Hudson, Julie. "Why Try to Quantify the Unquantifiable?" UBS Investment Research, April 11, 2005.

This report presents a new CSR framework, and in the process conducts a thoughtful and careful discussion of the importance of social factors in corporate financial results. The author argues that "when a firm makes changes in any of product strategy, financing decisions, governance, or social issues, it is likely that the cost (or risk) to the company of not taking action is perceived by the firm to be higher than the cost (or risk) of doing something. For companies, this suggests that there is a connection between at least some social issues and finance; in short, that social risk is business risk. [Therefore]...[p]otential corporate social liabilities should be viewed as a potential claim on the business, and therefore can be incorporated into standard valuation models, such as the enterprise value-added model."

The CSR framework has a three-part structure:

First, key issues are identified - the author views the 'triple bottom line' framework as a good place to start.

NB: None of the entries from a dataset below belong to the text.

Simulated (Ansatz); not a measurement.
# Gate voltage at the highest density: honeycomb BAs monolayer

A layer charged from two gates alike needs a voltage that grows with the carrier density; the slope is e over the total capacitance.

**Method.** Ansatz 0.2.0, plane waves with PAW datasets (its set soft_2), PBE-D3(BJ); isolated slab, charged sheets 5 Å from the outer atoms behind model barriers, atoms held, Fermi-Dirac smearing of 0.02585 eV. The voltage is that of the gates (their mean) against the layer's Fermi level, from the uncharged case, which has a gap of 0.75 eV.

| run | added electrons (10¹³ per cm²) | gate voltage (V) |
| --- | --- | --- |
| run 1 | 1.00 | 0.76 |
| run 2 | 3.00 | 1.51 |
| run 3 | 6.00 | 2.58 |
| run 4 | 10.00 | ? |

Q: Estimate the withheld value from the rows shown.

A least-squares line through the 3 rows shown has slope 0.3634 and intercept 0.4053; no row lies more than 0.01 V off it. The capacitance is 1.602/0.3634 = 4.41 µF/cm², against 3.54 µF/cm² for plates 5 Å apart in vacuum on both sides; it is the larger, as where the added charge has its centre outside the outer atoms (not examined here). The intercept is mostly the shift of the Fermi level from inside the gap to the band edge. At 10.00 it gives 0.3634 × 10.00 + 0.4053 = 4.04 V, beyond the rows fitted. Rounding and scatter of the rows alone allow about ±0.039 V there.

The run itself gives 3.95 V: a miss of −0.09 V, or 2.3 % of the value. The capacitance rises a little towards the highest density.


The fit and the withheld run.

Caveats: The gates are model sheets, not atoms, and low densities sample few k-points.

Second, the potential significance is assessed - "how much will people (the public, investors, company management and employees, regulatory bodies, lawyers) care about it?" At this stage a calculation may be made of "the financial value of damage done, or costs externalized."

Finally, the estimated financial impact is incorporated into standard valuation frameworks. The author recommends use of scenario analysis to capture the potential impact of liabilities.

The report concludes with examples of the implementation of this framework in specific industries. This is the most comprehensive attempt we have seen to date to incorporate social factors into a sell-side valuation framework.